Aroon DeepJun 25, 2016, 02:41 PM | Updated 02:41 PM IST

Image Credit: STR/AFP/Getty Images


The committee headed by multiple award-winning Indian director and screenwriter Shyam Benegal, which was instated to reform the Central Board of Film Certification (CBFC), has made some seemingly liberal recommendations.

Chief among them are, taking away CBFC’s ‘power’ to censor films, adding more categories to the existing three (U, U/A, A), and denying certification if the rating asked for is too mild for the actual content in the film, or if the film in question contravenes the ‘sovereignty and integrity of India’.

Before I explain why the Benegal committee’s recommendations are not good for the CBFC, it’s necessary to understand how the Board works in the present.

Currently, any filmmaker can submit their films to the CBFC and receive a list of modifications that they can make to get a rating of their choice. When the CBFC doesn’t want any changes, the filmmakers get a certificate immediately.

While this system is censorious, it is worth noting that it is infinitely more transparent than film certification boards in other Asian countries like China, or even the United States’ (US) Motion Picture Association of America (MPAA), where no information is made available on the censors’ deliberations on a film.

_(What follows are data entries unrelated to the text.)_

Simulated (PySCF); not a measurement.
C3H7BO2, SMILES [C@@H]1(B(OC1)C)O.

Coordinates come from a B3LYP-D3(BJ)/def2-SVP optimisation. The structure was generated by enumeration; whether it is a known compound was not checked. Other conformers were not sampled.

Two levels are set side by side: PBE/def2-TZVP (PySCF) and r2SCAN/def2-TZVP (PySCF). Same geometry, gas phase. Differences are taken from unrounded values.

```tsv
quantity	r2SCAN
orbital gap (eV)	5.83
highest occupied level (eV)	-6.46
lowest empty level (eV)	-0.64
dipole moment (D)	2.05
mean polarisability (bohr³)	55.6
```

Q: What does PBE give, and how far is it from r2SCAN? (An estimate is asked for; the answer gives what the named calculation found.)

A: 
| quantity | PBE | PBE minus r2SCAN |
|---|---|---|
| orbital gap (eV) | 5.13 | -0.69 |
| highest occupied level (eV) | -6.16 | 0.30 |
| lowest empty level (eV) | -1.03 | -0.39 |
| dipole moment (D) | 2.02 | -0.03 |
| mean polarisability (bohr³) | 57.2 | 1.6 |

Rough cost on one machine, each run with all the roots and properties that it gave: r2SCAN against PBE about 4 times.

In India, lists of recommended cuts are readily available for both the filmmaker and the public to scrutinise. They are even provided on the Board’s website, and can be accessed by filing a Right to Information (RTI) application. The CBFC is surprisingly rarely credited for its transparency, as critics overlook it and focus instead on how unnecessary it is as an institution, or to lambast individual chairpersons heading it.

This power — of transparently suggesting modifications — will be taken away from the CBFC if the Benegal committee has its way. In the absence of this power, the CBFC will, in all likelihood, simply refuse to give certificates to films that they believe need to be edited to get a rating of the producer’s choice.

Benegal panel’s recommendations allow for this to happen. The committee says that a certificate can be denied to a filmmaker if a film crosses the ‘ceiling’ of content acceptable in the desired rating. Based on precedent, it is safe to say that where exactly this ceiling stands will be a matter of fierce disagreement among the Board’s members.

Realistically speaking, the CBFC will continue working with filmmakers to create an acceptable edit of the film for public exhibition. But this time around, it will be at the expense of transparency. Nobody will know what scenes were removed.

Filmmakers will also be put under a legal gag until the certification process of their films end. Under a regime with Benegal’s recommendations, and the double whammy of not being able to talk publicly about the certification process of individual films, transparency and democracy will suffer. This will result in a system that stands in stark contrast to the Benegal Committee’s intentions.

Illustrative evidence for a ‘no-censor’ rating board exercising incredible influence over a film’s final cut is already available.

South Korea’s film classification authority The Korea Media Rating Board (KMRB) has a system that is identical to what the Benegal committee proposes. The KMRB can refuse certification to a film, even if the producer asks for the most explicit rating, and stare blankly out of the window until the filmmaker returns with a re-edited version of the film.

Acclaimed filmmaker Kim Ki-Duk’s thriller/drama film Moebius was banned in South Korea, as the KMRB refused certification to the film, citing incest scenes that are considered taboo across the country. Kim eventually returned to the KMRB with some scenes removed and was then granted a certificate. Such a scenario is likely to occur for films in India, too.

Since a clause allows the Board to reject certification to films that cause harm to India’s ‘sovereignty and integrity’, the possibility of the Board using it to stifle dissent, and in a way that is not befitting of democracy, certainly exists.

As things stand at the moment, the Information & Broadcasting Ministry has a choice. It can leave the CBFC as it is and let it evolve and liberalise on its own - as it has for decades, or eliminate CBFC’s transparency and turn it into an Orwellian organisation with no public accountability.

It is improbable that we will get rid of the CBFC in the short term; therefore, we must be cautious of so-called reforms that, despite any panel’s best intentions, might worsen the way the CBFC operates.